In Florida, as in most other US states, those who buy or sell properties much understand and anticipate transfer tax. Let’s break down everything you need to know about the Florida real estate transfer tax, who pays transfer taxes in Florida, and other considerations.
Real Estate Transfer Tax Overview
When a real estate transaction is made, some tax is almost always due to cover the costs associated with transferring the property or deed from one person to another. The new deed of a real estate transaction, for example, will show the new owner’s name and record that the seller legally transferred ownership of the property to the new owner.
Most US states impose a property transfer tax or real estate transfer tax since counties are responsible for recording these changes and updating national records.
Florida’s Documentary Stamp Tax
Florida is no exception to the above national trend. The only difference is that Florida calls its real estate transfer tax the “documentary stamp tax”. This tax can apply to a wide variety of properties, including:
- Warranty deeds
- Quitclaim deeds
- Contracts for rights to mine certain natural resources
- Deeds in lieu of foreclosure
- Assignments of leasehold interest, beneficial interest in a trust, or contract or agreement for a deed
Florida also requires the documentary stamp tax to be presented when the deed is shown to the county clerk to be filed on record. In a practical sense, the cost of the tax is due when the deal is officially closed.
How Much is the Real Estate Transfer Tax in Florida?
The Florida real estate transfer tax varies depending on the county. In every county except Miami-Dade, the Florida transfer tax is 0.7% of the purchase price of the home. In Miami-Dade County, the tax rate is 0.6%. Thankfully, calculating the addition of this closing cost to any given real estate deal is easy.
In Florida, every county except for Miami-Dade has the same tax rate: $.70 per $100 of the deed’s total consideration cost. Here’s a basic example:
- A property is purchased for $200,000
- Dividing the initial sale price by $100 makes $2000
- Multiply that price by 0.70 for $.70
- The resulting cost is $1400, which is the documentary stamp tax for that property
However, in Miami-Dade County, the tax rate is $.60 per $100 for the deed’s original price. The same formula as outlined above can be used here to get the requisite tax cost.

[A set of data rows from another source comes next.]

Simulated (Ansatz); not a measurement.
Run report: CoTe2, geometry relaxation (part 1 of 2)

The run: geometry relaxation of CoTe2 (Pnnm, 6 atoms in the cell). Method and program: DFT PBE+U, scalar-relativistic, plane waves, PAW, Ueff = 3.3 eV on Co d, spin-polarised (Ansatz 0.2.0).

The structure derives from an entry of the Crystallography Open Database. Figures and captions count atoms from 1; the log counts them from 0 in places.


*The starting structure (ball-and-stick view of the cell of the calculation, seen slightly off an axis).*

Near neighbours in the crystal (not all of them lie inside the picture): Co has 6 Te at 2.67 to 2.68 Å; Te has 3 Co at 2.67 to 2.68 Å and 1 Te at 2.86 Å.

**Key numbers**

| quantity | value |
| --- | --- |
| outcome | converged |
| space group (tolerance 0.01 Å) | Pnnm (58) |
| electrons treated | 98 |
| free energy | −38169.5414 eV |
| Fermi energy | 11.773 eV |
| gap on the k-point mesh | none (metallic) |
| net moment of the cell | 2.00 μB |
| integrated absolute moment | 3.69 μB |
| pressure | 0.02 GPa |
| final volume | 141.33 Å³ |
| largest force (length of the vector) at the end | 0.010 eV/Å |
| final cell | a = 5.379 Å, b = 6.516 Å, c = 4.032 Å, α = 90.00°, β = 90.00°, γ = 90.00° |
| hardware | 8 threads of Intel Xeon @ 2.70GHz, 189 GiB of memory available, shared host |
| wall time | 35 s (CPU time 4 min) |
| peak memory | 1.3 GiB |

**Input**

Who Pays the Florida Transfer Tax?
Like most closing costs, this is highly negotiable, and the seller may opt to cover the Florida transfer tax in order to make the burden of purchasing real estate easier on the buyer. Indeed, real estate agents often default to assigning the Florida transfer tax cost to the property’s seller in lieu of hearing an objection.
In this case, a real estate agent who facilitated the deal can obtain a check for the tax rate amount from the seller before the deed is recorded at the county clerk’s office. On the other hand, the buyer can present this amount to the real estate agent or bring the tax amount, and the deed, down to the county clerk’s office themselves.
In short: usually, the seller pays for this closing cost. But the buyer can as well, depending on the negotiations and deal specifics.
As mentioned, documentary stamp taxes are typically paid to the property county’s clerk or recorder as soon as the deed is recorded. But suppose the document is recorded after the 20th day of the month. In that case, the tax cost must be paid straight to the Florida Department of Revenue so that the costs can be accurately allocated and tallied for the monthly income ledger for the state.
If payment of the documentary stamp tax is late, whoever is responsible for the payment (usually the seller, but occasionally the buyer) will need to pay:
- 10% of the tax owed per month late up to 50% maximum
- Interest that accrues every year
This rarely occurs, however, as Florida transfer taxes are typically included with usual closing cost considerations.
Mortgage Transfer Taxes
The Florida real estate transfer tax is also charged on mortgage transfers as well as deed transfers. The price can vary slightly, but it’s usually $.35 per $100 for the remaining mortgage cost. This does mean that mortgages with less remaining will incur less of a Florida transfer tax. Mortgages with the majority of their cost still owed to the bank or lending institution will incur heavier taxes.
As with regular real estate transfer taxes, these costs are usually collected as part of the overall closing costs for a mortgage transfer deal. However, the buyer usually pays the mortgage transfer tax in Florida. This is open to negotiation, but it’s often because those selling their mortgages are attempting to get out of the property with as much money as possible to buy another property or downsize.
Are There Any Exemptions to the Documentary Stamp Tax?
Yes, there are some exemptions to the documentary stamp tax, though only a few. Government agencies, county properties, some municipalities, and most state agencies do not have to pay Florida documentary stamp tax when a property is transferred from one owner to the other. This is similar to exemptions in other states throughout the US. Without these exemptions, the government would often essentially pay itself: a waste of time.
Furthermore, no property tax will be charged if your Florida deed is being changed, rather than being transferred. For example, adding a spouse as an owner to a home deed will not result in a transfer tax being levied since no transfer is occurring. This sometimes applies to inheritance transfers, but not usually.
All in all, Florida transfer taxes are relatively easy to understand and account for when calculating the true overall cost of transferring real estate or making a purchase. Remember to add the Florida transfer tax cost to your total by first determining whether you are in Miami-Dade County or another county. And don’t hesitate to ask your realtor or another financial expert for more advice or options. Good luck!